When you enable the Defender for Servers plan, the plan is enabled for the default workspace, and the Security solution is enabled.
If you have VMs in multiple locations, Defender for Cloud creates multiple workspaces accordingly to ensure data compliance.
Default workspace names are in the format [subscription-id]-[geo].
If you are running Microsoft Sentinel (Microsoft’s SIEM/SOAR) it’s important to note these best practices regarding Workspaces:
Use the same workspace for both Microsoft Sentinel and Microsoft Defender for Cloud, so that all logs collected by Microsoft Defender for Cloud can also be ingested and used by Microsoft Sentinel. The default workspace created by Microsoft Defender for Cloud will not appear as an available workspace for Microsoft Sentinel.
Since Defender for Cloud uses the Log Analytics infrastructure, it is important to verify the Log Analytics agent and Azure Monitor agent options you have. Check the following article to know more – Plan Defender for Servers agents and extensions deployment | Microsoft Learn.
Settings and Monitoring
If you head over to your Defender for Cloud portal and select Environment Settings and Defender Plans, you will see the Settings & Monitoring option.
You can use these settings to change some of the components, like the log analytics/azure monitor agent.
Here, you can change your workspace. For example, in my lab, I am pointing it to the Microsoft Sentinel Workspace. Click on Edit Configuration to see the options available.
Another example (and I’ll cover this topic in a future article) is to change the default vulnerability assessment solution:
On the same page, you can change settings such as the endpoint protection integration, configure the agentless scanning for VMs, set the guest configuration agent, and more.
Permissions and Roles
Defender for Cloud basically has two built-in roles to control Defender for Cloud access:
- Security Reader: Provides viewing rights to Defender for Cloud recommendations, alerts, security policy, and states. This role can’t make changes to Defender for Cloud settings.

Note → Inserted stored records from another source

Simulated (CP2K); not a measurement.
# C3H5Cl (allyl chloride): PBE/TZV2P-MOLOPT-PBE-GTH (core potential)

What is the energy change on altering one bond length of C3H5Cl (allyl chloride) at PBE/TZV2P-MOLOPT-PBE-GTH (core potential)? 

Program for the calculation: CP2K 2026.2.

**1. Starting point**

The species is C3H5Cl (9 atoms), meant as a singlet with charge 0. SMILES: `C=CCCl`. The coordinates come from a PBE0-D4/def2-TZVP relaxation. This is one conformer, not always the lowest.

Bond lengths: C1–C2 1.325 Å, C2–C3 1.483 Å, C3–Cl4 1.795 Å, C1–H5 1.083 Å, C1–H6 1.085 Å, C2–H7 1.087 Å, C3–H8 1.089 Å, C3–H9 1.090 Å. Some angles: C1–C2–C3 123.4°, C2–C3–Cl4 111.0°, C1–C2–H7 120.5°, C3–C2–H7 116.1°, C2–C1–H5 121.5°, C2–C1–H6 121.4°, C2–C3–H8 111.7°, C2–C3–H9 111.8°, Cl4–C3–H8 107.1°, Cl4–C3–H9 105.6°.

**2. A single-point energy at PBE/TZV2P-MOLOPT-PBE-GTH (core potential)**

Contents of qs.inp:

- Security Admin: Provides Security Reader rights and the ability to update security policy, dismiss alerts and recommendations, and apply recommendations.
Enabling the Plan
Enabling Defender for Servers is quite easy after you plan it. You just need to head over to your Defender for Cloud portal, Environment Settings, Select the subscription, and turn on the plan like the image below.
To choose between P1 or P2 plan click on the Change plan option and select the one you want to deploy.
Defender for Endpoint Integration and Extensions
Defender for Endpoint Integration
As I mentioned earlier, there is a native integration between Defender for Servers and Microsoft Defender for Endpoint, which is the service that is going to provide endpoint detection and response (EDR) and other threat protection features. These are the same features that are provided by Microsoft Defender for Endpoint Plan 2, however, when it comes to the server license, you are going to get the same MDE P2 protections as part of the Server P1 plan as you can see in the image below:
You can check the list of features below:
– Attack surface reduction to lower the risk of attack.
– Vulnerability assessment and mitigation provided by Defender for Endpoint integration with Microsoft Defender Vulnerability Management.
After enabling the Defender for Servers plan, you will get the Defender for Endpoint extension that will be automatically deployed to your servers and used to deploy and integrate the Defender for Endpoint sensor on the machine.
Regarding the OS support for MDE for Windows, you can install it on the following versions:
- Windows Server 2008 R2
- Windows Server 2012 R2
- Windows Server 2016
- Windows Server Semi-Annual Enterprise Channel
- Windows Server 2019 and later
- Windows Server 2019 core edition
- Windows Server 2022
For Linux requirements, please check Microsoft Defender for Endpoint on Linux | Microsoft Learn.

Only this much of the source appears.